Anya Hindmarch founded her business in London in 1987. The luxury brand is now known for its ground-breaking work in sustainability. It is committed to creating responsibly, and striving to innovate to reduce its impact on the earth, whilst also using its platform to drive education and discussion around the subject. This is demonstrated by the triptych of bags on display here.
Creativity, modern craftsmanship and personalisation sit at the heart of everything Anya Hindmarch does. She is a passionate advocate of British design and arts and is an Emeritus trustee of both the Royal Academy of Arts and the Design Museum. In 2017, Anya Hindmarch was awarded a CBE in recognition for her contribution to the British fashion industry.
Behind the sustainability work of Anya Hindmarch is the manta ‘progress, not perfection.’
I'm not a plastic bag, 2007,
Anya Hindmarch, We Are What We Do
I'm not a plastics bag https://www.modip.ac.uk/artefact/aibdc-008710
This canvas tote was marketed as part of an anti-plastic bag campaign in association with We Are What We Do. Working alongside the creative agency Antidote, the promotion of the bag was designed to reduce the number of plastic carrier bags used by changing the behaviour of middle-class women. Hindmarch herself commented on how fashion can persuade people that ‘it’s not cool to use a plastic bag.’ At the time, Hindmarch’s handbags were retailing upwards of £700, so the appearance of a bag by such a prominent designer at the price of just £5 in the UK, USA, Japan, and Taiwan caused a significant reaction. The limited number of bags produced also enhanced the excitement with, in some cases, kilometre-long queues outside shops being reported. The bag sold out in all four countries in as little as five hours. They generated much publicity for the campaign within the media. US Vanity Fair magazine gave them away as a goodie bag at their Oscar Party. As such, many celebrities including Kylie Minogue, Mischa Barton, Sienna Miller, Keira Knightley, Lily Allen, Erin O’Connor, and Lily Cole, were seen with them.

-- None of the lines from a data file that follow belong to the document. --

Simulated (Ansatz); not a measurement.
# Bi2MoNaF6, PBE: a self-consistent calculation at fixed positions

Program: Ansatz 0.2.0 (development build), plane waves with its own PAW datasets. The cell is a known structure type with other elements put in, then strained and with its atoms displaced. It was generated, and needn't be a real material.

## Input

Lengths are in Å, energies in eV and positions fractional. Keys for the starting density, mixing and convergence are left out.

It was suggested that the long queues of people waiting to purchase the bag were made up of green-consumers wanting to wear their eco-credentials on their arms. However, many of the bags quickly ended up on auction sites for inflated prices.
I am a plastic bag, 2020
I am a plastic bag https://www.modip.ac.uk/artefact/aibdc-008711
This black and white shopping bag is from the ‘I am a plastic bag’ collection and is a continuation of the ‘I am not a plastic bag’ campaign. This bag, designed to never be thrown away, is made from a cotton canvas-feel material created using 32 half-litre plastic bottles and then coated with polyvinyl butyral (PVB) used to stop car windscreens from shattering.
It took two years of research to create the cotton canvas-like fabric and coating, which is made in Taiwan. The country is world leading in recycling and innovation. The bags are crafted in Florence, with the leather coming from an Italian Gold standard Working Group Tannery. The company’s aim is to also make the plastic fabric in Italy to reduce carbon footprint.
To promote the launch of the product range, instead of doing a London Fashion Week show, Hindmarch filled her 3 flagship shops in London with 90,000 bottles as a way of drawing attention to the waste generated by using single-use bottles.
Universal bag, 2021
Anya Hindmarch, Solent Group, Sainsbury’s
This large purple tote bag is the latest by Anya Hindmarch to contribute to the debate on the material value of plastics. It was made by the Solent Group (Solent International Ltd) for Sainsbury’s, with a green version being available through Waitrose.
The Universal bag is intended to tackle a number of sustainability problems by being desirable, durable, and reusable. It is made of 100% recycled materials and is, itself, 100% recyclable. The bag has a 10-year guarantee, however, when it gets to the end of its useful life it can be easily returned to the manufacturer. The bag can be folded up into the internal pouch which creates a parcel with a pre-paid Freepost returns label. At this point it can be placed in a postbox. Once with the manufacturer, it can be recycled locally.